$59M office park sale sets record for region
IN THIS ARTICLE
- Real Estate Topic
- Marlize van Romburgh Author
By Marlize van Romburgh Friday, July 20th, 2012
A 1.2 million-square-foot office park in Camarillo has changed hands, marking the largest industrial property deal in the region’s history.
The $59.1 million sale of the Mission Oaks Corporate Center to Los Angeles-based Rexford Industrial also edges out the 2002 sale of Oxnard’s 13-building Topa Tower financial plaza, which was purchased by the late Los Angeles investor John Anderson for a reported $58 million.
Rexford co-founder and Senior Managing Partner Howard Schwimmer told the Business Times that his firm, which focuses entirely on Southern California industrial properties, saw significant long-term upside potential in the three-building Mission Oaks center.
“It’s a market we own property in and are very familiar with, and this was just a fantastic opportunity in that it had stable long-term income in place,” Schwimmer said.
The two tenants at the Mission Oaks Boulevard property are Deckers Outdoor Corp., the Goleta-based footwear firm, which leases two of the buildings for a total of 732,606 square feet of warehouse space, and Technicolor, which leases 455,709 square feet.
The property is 74 percent occupied.
Schwimmer said Rexford has an approximately $8 million budget dedicated to sprucing up the 300,000 square feet of vacant space, which it plans divide into smaller suites.
While the Camarillo deal was typical of Rexford’s acquisition strategy — buying underperforming properties, remodeling and managing them — this deal was on the larger end of its spectrum, Schwimmer said.

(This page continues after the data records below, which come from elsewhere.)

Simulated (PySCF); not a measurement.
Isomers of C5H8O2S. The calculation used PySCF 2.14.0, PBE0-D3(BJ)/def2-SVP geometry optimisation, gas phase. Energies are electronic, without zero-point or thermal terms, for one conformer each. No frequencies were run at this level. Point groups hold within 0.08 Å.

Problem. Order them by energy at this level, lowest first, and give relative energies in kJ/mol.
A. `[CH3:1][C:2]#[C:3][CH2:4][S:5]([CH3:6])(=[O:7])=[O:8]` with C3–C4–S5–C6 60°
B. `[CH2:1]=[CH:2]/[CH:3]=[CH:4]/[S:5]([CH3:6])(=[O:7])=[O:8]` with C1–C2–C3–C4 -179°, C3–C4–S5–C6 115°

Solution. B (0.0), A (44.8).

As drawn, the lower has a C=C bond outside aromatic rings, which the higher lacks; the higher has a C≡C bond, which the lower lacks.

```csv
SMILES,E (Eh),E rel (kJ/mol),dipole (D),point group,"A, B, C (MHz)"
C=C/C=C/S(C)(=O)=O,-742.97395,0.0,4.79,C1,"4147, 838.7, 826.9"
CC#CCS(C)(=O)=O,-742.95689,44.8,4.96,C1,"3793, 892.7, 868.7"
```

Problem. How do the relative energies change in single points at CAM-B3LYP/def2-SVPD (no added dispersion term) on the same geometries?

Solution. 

A bank was involved with the deal negotiations between the seller, he said, although the loan was performing. He declined to elaborate on the specifics.
Commercial real estate brokers Barbara Emmons, Darla Longo, Mike Kendall, Doug Shaw, Paul Farry and Jim Meaney of CBRE announced the sale after negotiating the deal for the seller. The previous owner was Sandstone Properties, records show.
Farry told the Business Times the size of the transaction validates the return of the region’s investment market. Many investors with access to capital are jumping in early, sensing that the region’s commercial real estate markets have bottomed out, he said.
“Investors are looking at regional conditional improvement in market,” he said. “They’re looking at the whole Southern California region. It seems like the larger properties are beginning to trade more.”
The Mission Oaks Corporate Center received five to six legitimate offers, Farry said.
But Bill Watkins, the chief economist at the Center for Economic Research and Forecasting at California Lutheran University in Thousand Oaks, was skeptical. “It certainly is good to see the sale, and it will probably put some more resources than the previous group was willing to put into the market,” he said.
But the sale doesn’t necessarily confirm a market recovery, he said, and was likely a one-time chance for an opportunistic buyer. “This sounds like an under-leased project that’s being sold … People who do this usually come in, they tend to buy at a good price and then invest in the property and can do well.”
Vacancy rates in the county’s industrial market remain high, he said, and are expected to stay that way for several years.
Ventura County’s industrial property market overall has a 9 percent availability rate, higher than Los Angeles County’s 8 percent but below the 10-plus percent in the Inland Empire, according to a second-quarter market report by Mike Foxworthy Jr. and George Eales of Daum Commercial Real Estate Services.
The report noted that Camarilllo’s availability rate has improved by 10 percent since 2011 to 6.6 percent: “Camarillo has seen a remarkable recovery since the beginning of the recession and their availability rate is now competitive with all other markets in the West County.”
The Camarillo center is the ninth-largest office park in the Tri-Counties and the third-largest in the Ventura-Oxnard-Camarillo corridor, according to the Business Times’ annual survey, which ranks the parks by square footage.